March 5, 2012
Public Library Standards
The Minister for libraries has said that the Government won't set standards for the public library service, and despite years of being told that they should, councils haven't set standards either. So here are some that could and should be used
1. Every library should have more books available than it did this time last year
2. Every library should be open longer hours than it was last year
3. Every library should be clean, with its windows washed and its light fittings working
4. Every public computer in a library should work properly
5. Every library should provide some private space for quiet study
Performance against these should be measured and shown not only only the library notice board but on a national website
If we adopted these standards and stuck to them, I guarantee the public library service would improve out of recognition; people would use it more, and no one would want to close a library without providing a better one nearby. In just 5 years we would have a library service that would be the envy of the world.

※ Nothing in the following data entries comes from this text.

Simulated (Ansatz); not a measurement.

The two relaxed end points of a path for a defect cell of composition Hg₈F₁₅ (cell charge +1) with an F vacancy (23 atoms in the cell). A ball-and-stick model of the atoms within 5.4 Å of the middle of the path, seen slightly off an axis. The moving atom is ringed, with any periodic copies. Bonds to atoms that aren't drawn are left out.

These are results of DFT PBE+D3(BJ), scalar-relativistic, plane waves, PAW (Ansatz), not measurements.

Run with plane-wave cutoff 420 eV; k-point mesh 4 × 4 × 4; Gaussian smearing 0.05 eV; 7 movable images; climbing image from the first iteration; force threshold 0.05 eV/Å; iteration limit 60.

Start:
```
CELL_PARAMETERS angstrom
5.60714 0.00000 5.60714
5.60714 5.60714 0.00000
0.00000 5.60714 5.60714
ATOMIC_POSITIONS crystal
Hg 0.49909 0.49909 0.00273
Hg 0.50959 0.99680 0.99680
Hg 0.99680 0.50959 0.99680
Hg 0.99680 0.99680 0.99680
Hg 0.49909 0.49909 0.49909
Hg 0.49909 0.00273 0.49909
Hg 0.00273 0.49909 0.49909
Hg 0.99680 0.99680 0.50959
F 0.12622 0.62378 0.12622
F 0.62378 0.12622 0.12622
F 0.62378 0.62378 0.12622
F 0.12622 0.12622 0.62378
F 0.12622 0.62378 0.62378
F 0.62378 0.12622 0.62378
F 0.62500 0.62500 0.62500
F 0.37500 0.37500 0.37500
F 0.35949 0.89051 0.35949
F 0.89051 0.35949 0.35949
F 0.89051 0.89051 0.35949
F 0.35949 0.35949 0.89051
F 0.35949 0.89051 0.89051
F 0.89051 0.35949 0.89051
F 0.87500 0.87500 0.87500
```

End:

I know that libraries do a lot more than what is highlighted in this list- and how important those other things are. But if we measure and improve the 'core' and basic service - there is no limit to the value that libraries can bring.
If we want councils to continue to run libraries - then these measures will show everyone how well each council performs.
Posted by Perkins at March 5, 2012 6:56 AM
I can't argue with 3-5, but 1 & 2 are ridiculous. If the number of books grows year on year without proper collection management & weeding, shelves will be packed to overflowing without scope to properly display and promote stock. Furthermore, without ever increasing budgets, year on year increases in opening hours will never happen (and nor should it, we should be focusing on increasing usage of services during existing hours before pouring good money after bad by 'simply' extending opening hours in some attempt at 'service standards').
Perhaps you should take a look at Scotland, where PLQIM provides a far more comprehensive benchmark for service delivery.
Posted by: Caledonian Librarian at March 5, 2012 9:43 PM
I didn't say there shouldn't be proper collection management and weeding - why would I?
But while I don't know what PLQIM means I do notice that the use of the public library service in Scotland has gone down in every year since 2003 and - curiously - so have the number of books available within it.
Perhaps if one were to refill the empty space, which is what I sm suggesting, with books that people want to read, then the use of the library service would go up
Is it that hard to understand?
By the way the funding of the service has more or less risen with inflation - at least that's what the figures say .. unless you have some others.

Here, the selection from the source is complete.